WARSAW: The United States embassy will have “no further dealings” with the speaker of the Polish parliament after claims he insulted President Donald Trump, its ambassador said on Thursday.
Tom Rose said the decision was made because of speaker Wlodzimierz Czarzasty’s “outrageous and unprovoked insults” against the US leader.
“We will not permit anyone to harm US-Polish relations, nor disrespect (Trump), who has done so much for Poland and the Polish people,” Rose wrote on X.
Poland’s Prime Minister Donald Tusk responded the same day, writing on X: “Ambassador Rose, allies should respect, not lecture each other.”
“At least this is how we, here in Poland, understand partnership.”


On Monday, Czarzasty criticized a joint US-Israeli proposal to support Donald Trump’s candidacy for the Nobel Peace Prize.
“I will not support the motion for a Nobel Peace Prize for President Trump, because he doesn’t deserve it,” he told journalists.
Czarzasty said that rather than allying itself more closely with Trump’s White House, Poland should “strengthen existing alliances” such as NATO, the United Nations and the World Health Organization.

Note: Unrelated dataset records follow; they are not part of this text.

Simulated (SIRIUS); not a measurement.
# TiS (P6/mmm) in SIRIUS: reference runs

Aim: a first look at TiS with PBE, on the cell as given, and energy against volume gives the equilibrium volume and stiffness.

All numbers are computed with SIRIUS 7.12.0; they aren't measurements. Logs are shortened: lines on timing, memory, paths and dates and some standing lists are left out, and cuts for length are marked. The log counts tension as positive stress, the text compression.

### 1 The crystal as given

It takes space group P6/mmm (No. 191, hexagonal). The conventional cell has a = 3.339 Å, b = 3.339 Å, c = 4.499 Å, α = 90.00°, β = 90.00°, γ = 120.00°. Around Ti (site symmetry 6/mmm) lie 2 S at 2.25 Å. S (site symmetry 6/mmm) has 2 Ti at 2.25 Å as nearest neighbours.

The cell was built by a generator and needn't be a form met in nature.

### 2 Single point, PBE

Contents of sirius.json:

He criticized Trump’s leadership, including the imposition of tariffs on European countries, threats to annex Greenland, and, most recently, his claims that NATO allies had stayed “a little off the front lines” during the war in Afghanistan.
He accused Trump of “a breach of the politics of principles and values, often a breach of international law.”
After Rose’s reaction, Czarzasty told local news site Onet: “I maintain my position” on the issue of the peace prize.
“I consistently respect the USA as Poland’s key partner,” he added later on X.
“That is why I regretfully accept the statement by Ambassador Tom Rose, but I will not change my position on these fundamental issues for Polish women and men.”
The speaker heads Poland’s New Left party, which is part of Tusk’s pro-European governing coalition, with which the US ambassador said he has “excellent relations.”
It is currently governing under conservative-nationalist President Karol Nawrocki, a vocal Trump supporter.
In late January, Czarzasty, along with several other high-ranking Polish politicians, denounced Trump’s claim that the United States “never needed” NATO allies.
The parliamentary leader called the claims “scandalous” and said they should be “absolutely condemned.”
Forty-three Polish soldiers and one civil servant died as part of the US-led NATO coalition in Afghanistan.